On Wed, Jan 17, 2007 at 11:47:33AM +0100, Henrik Nordstrom wrote:
<snip>
> Does the implied LWS rule apply to header names, even if it's not
> allowed in MIME? Allowing LWS around the header name does not make
> sense, but it is not explicitly forbidden.
LWS is not allowed.
<snip>
> Content-Length : 100
BNF makes it clear.
token = 1*<any CHAR except CTLs or separators>
message-header = field-name ":" [ field-value ]
field-name = token
separator = [...] | SP | HT
What we have there is malformed; separators (SP) are not allowed in tokens.
<snip>
> Content-Length
> :100
What we have here is malformed; CTLs (CR/LF) are not allowed in tokens.
<snip>
> And how SHOULD a recipient react if there is multiple Content-Length
> headers?
The same way it MUST react whenever it gets any header that isn't allowed
multiples -- reject the message as blatantly malformed:
Multiple message-header fields with the same field-name MAY be
present in a message if and only if the entire field-value for that
header field is defined as a comma-separated list [i.e., #(values)].
It MUST be possible to combine the multiple header fields into one
"field-name: field-value" pair, without changing the semantics of the
message, by appending each subsequent field-value to the first, each
separated by a comma.
(Section 4.2, page 32)
> These aspects is critical for defining the message delimiting within the
> protocol, and still the specs is quite silent on the details which calls
> for the kind of interoperability problems shown in the report.
If I may insert my two cents here: the spec is so fuzzy, poor, and inconsistent
in OTHER places that it affects the overall quality and ability to implement.

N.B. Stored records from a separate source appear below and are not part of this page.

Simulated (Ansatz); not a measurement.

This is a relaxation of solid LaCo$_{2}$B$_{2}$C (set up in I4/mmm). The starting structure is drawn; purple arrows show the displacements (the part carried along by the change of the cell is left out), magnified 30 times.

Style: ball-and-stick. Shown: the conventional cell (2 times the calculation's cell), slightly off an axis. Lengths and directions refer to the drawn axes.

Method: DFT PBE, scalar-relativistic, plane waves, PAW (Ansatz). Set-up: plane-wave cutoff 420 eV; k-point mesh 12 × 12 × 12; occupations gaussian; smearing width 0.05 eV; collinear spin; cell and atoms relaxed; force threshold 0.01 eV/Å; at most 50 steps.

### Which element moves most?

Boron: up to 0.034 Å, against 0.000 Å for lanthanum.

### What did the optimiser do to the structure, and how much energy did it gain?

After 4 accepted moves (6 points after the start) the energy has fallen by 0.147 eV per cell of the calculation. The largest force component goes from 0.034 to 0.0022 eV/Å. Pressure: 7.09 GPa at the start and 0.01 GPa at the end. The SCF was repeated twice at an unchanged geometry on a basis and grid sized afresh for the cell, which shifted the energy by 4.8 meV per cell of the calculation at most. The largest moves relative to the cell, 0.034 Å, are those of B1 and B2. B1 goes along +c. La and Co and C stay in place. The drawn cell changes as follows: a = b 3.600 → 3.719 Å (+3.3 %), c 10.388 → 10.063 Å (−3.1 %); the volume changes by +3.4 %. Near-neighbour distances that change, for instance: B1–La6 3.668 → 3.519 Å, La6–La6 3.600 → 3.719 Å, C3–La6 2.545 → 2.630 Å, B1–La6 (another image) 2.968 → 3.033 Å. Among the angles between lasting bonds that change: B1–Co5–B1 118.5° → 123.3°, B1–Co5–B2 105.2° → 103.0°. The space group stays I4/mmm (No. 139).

In my experience, it got _very_ tempting to just start ignoring the spec and do
a pigeon HTTP/1.1 implementation. Here, I think things are actually pretty
clear and obvious, except for the CR-CR-LF possibility (parsing LWS has been a
very obnoxious thorn in my side) -- but the implementer has to still be paying
attention to catch all the details.
--
Travis